Yet, as Haass argues, notwithstanding “the isolationist temptation,” the United States “does not have the option of becoming a giant gated community.” Minding our own business proved unworkable in the interwar period between World War I and World War II. It is likely to be even less realistic today in a world of terrorist threats, WMD proliferation and economic interdependence.

So what are our foreign policy options? There are three main alternative “grand strategies.”

The first could be called unilateralist internationalist. The phrase may sound oxymoronic, but think George W. Bush and Dick Cheney and what is called neoconservatism.  

Neoconservatives believe that the United States must be active internationally but is better off pursuing our national interests mostly alone, welcoming allies when they share our views but just as content to act unilaterally if necessary. They are skeptical if not hostile toward the United Nations and do not wish to be constrained by international law. They lean toward the use of armed force —hard power — as a mode of exercising influence and achieving goals. And they believe in American Exceptionalism and flag waving.  

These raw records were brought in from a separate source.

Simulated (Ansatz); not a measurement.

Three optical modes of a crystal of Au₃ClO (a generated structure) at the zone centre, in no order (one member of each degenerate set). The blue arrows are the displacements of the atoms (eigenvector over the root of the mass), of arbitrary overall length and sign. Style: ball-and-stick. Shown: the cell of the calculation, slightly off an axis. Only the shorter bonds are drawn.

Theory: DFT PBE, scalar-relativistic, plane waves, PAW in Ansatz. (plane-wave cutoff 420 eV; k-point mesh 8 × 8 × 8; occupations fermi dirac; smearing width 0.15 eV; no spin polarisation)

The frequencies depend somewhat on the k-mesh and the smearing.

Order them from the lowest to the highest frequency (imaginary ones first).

The second approach could be called multilateralist internationalist. Think Jimmy Carter, and Bill and Hillary Clinton, that is, liberal internationalism. They also feel the United States must be active internationally but choose to devote more energies to acting multilaterally, supporting not only alliances, but also the U.N. and global institution-building along with ratifying many worldwide treaties we are not now a party to (such as the Law of the Sea Treaty, the Biodiversity Treaty, and the Convention on the Rights of the Child). They view foreign policy as social work, doing good deeds such as fighting global poverty, AIDS and other problems. They tend to be dovish: reliant on soft power, more inclined to give diplomacy a chance except willing to use force at times in the name of humanitarian intervention. 

So-called realists represent a third school. In insisting we define our interests much more narrowly than the other two schools and reduce spending on both hard power (the defense budget) as well as soft power (the U.N. and foreign aid), they come close to being neoisolationist. 

The categories admittedly are not clear-cut. Barack Obama, for example, was variously labeled a liberal internationalist (he won the Nobel Peace Prize within months of occupying the White House), a neocon (he tripled the number of drone strikes George W. Bush had authorized) and a realist (he was considered pragmatic in his cautious reluctance to put boots on the ground). 

In fact, some observers went so far as to call him a neoisolationist insofar as he seemed to see his job as managing the decline of U.S. hegemony. Regarding the absence of any clear grand strategy on his part, Ian Bremmer, in Superpower, says “no president in decades has so lacked a clear foreign policy focus. He had the world thoroughly confused.” 

Donald Trump’s foreign policy may invite even more confusion. 

For reasons suggested above, I do not think neoisolationism is a viable option, leaving the choices between the first two options. Neither is without some drawbacks.

Neoconservatism seems a recipe for constant military intervention, raises questions about the limits of hard power and whether we can afford primacy, paying for both guns and butter; it invites charges of arrogance and puts a bulls-eye on our back. 

Liberal internationalism raises questions about the limits of soft power and whether it invites perceptions of weakness and whether we are naïve to rely so heavily on international organization and law and on Lyndon Johnson’s bromide that “ít is better to have your enemy inside the tent pissing out than outside the tent pissing in,” as if we know what it would take to get the likes of North Korea and al-Qaida inside the tent.

Both neoconservativism and liberal internationalism share a moralistic streak in the tradition of Woodrow Wilson, raising the question of whether we have the right and the capacity to spread our democratic values and do regime change in Libya, Syria, Afghanistan or anywhere else.

The toughest issue we face today is when, if ever, to engage in military intervention. Our penchant for frequent interventionism during the Cold War has continued into the post-Cold War era, leading some to criticize the United States as involved in “permanent war.” No doubt, we overintervene. 

But should the United States stand by and merely watch as an overseas actor rapes children, beheads people of another faith, destroys treasured antiquities and performs other atrocities, as ISIS did? Or are we obligated on occasion to engage in humanitarian intervention? And are there not instances when our vital interests are at stake, such as in Afghanistan where, even though we risk a Vietnam-style quagmire engaging in a seemingly endless counterinsurgency conflict, failure to do so risks leaving a safe haven for terrorists?  

There are many profound dilemmas in world politics today, often posing damned if we do, damned if we don’t choices. Difficult as these issues are, our leadership, along with the public, cannot afford to remain silent about them.

One hopes to hear more discussion of foreign policy concerns in the upcoming election season.

J. Martin Rochester, Curators’ Teaching Professor of Political Science at the University of Missouri-St. Louis, is author of 10 books on international and American politics, including his latest: “New Warfare: Rethinking Rules for An Unruly World.”